L.A. Confidential


Published September 1, 1997

EPPC Online

Anyone who may still be treasuring fond memories of the 1950s has got to have a hard time of it in coming up against the tendency of late 20th century culture—which seems to be obsessed with the notion that that decade was a horrible time in America’s history. Well, you may think as I do that they protest too much. It is because those who are old enough to remember know the inaccuracy of the politically correct version of the 50s—as the last gasp of patriarchy and racism and sexism and hypocrisy—that the cultural progressives must work so hard to convince us of it. That is why, when Hollywood returns to that period, it so often goes out of its way to convince us that Ozzie and Harriet America is not the ideal but the anti-ideal—a sinister mask for all that is ugliest in the human spirit.

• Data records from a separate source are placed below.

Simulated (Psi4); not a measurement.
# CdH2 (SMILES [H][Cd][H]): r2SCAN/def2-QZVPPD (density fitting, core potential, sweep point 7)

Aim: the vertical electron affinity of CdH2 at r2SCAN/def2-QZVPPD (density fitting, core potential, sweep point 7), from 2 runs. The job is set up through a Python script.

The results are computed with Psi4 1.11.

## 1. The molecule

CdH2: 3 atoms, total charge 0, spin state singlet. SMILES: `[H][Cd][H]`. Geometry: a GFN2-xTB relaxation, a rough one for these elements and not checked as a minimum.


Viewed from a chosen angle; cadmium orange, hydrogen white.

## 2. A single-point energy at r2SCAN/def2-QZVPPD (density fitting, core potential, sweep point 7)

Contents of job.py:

If it is “Ozzie and Harriet” which is so often the target of the decade’s detractors, it is “Dragnet” which is getting the same treatment in L.A. Confidential, a new film directed by Curtis Hanson from the novel by James Ellroy. Here the show is thinly disguised as “Badge of Honor” and it occupies a place in the background of the action for the sole purpose of showing up the fraud, as these film-makers see it, of any idea of “honor” being attached to the LAPD. It is, of course, now well known that the pre-riots LAPD was corrupt and racist and violent, but L.A. Confidential is here to tell you that you had no idea of how far it went, of how, after having protected the gangster and tax-evader, Mickey Cohen, for years, the LAPD decided not only to take over his rackets themselves but to summarily execute any rivals left over from the Cohen empire. Threatened with exposure, the bad cops (who, the final scene seems to suggest, were all the cops except two) ruthlessly murdered those who knew anything about their malefactions.

What? You don’t remember reading this story in the history books? Well, some licence has been taken with the facts ( “Just the facts, ma’am” is here only a comical catch-phrase from “Dragnet,” brought in at a key moment in order to discredit the show further). Instead of the 1950s style of “just the facts, ma’am,” L.A. Confidential has just the speculation and theory and conjecture and paranoia, ma’am, of the 1990s, and we are supposed to think it a beneficial exchange.

For some reason, the cast is dominated by Australians. James Cromwell, the lovable farmer from Babe plays Dudley Smith, a sinister police Captain who is in charge of the massive conspiracy. Guy Pearce plays Lt. Edmund Exley, an idealistic young officer whose father was killed by a perp and who wants to live up to the old man’s brilliant promise. Russell Crowe plays Officer Wendell, “Bud,” White, a sensitive soul under a ruthless exterior who saw his father beat his mother to death with a tire iron and ever since has had a thing about wife-beaters: he hates them and beats them up every chance he gets. He also beats a lot of other people up. He falls hard for Kim Basinger, a prostitute who makes her living by impersonating Veronica Lake for her johns. In addition, Kevin Spacey plays Sgt Jack Vincennes, the technical adviser to “Badge of Honor” and rather a preening peacock, but in the end one of the few good guys, while Danny De Vito plays the gossip columnist, Sid Hutchens, the editor of a scandal sheet called Hush Hush.

There is a lot more, but the story is much too long and convoluted to re-tell. You will know all you need to know about it if I tell you that it involves the following:

An incident of police brutality against Mexican Americans, for which a suitable scapegoat is found to bear all the blame.

Police solidarity against “ratting out” any colleague, however guilty, which only Exley willingly breaches

A mass murder which the cops pin on three young black kids, though in fact the cops do it.

The discovery by Exley, White and Vincennes of Smith’s evil racket and the final face off in a gun battle between the two good cops left alive and, seemingly, the rest of the force.

In a final moment of irony, the idealistic Exley, after having explicitly denied to an amused Smith (for whom it is obviously standard procedure) that he would shoot someone in the back whom he knew to be guilty but couldn’t convict, must decide whether or not to shoot Smith in the back. What do you think he does?

It’s a long way to go round in order to discover that maybe things haven’t changed so much since the 1950s after all. It doesn’t really matter anyway. All that matters is stoking up the paranoia of the 1990s.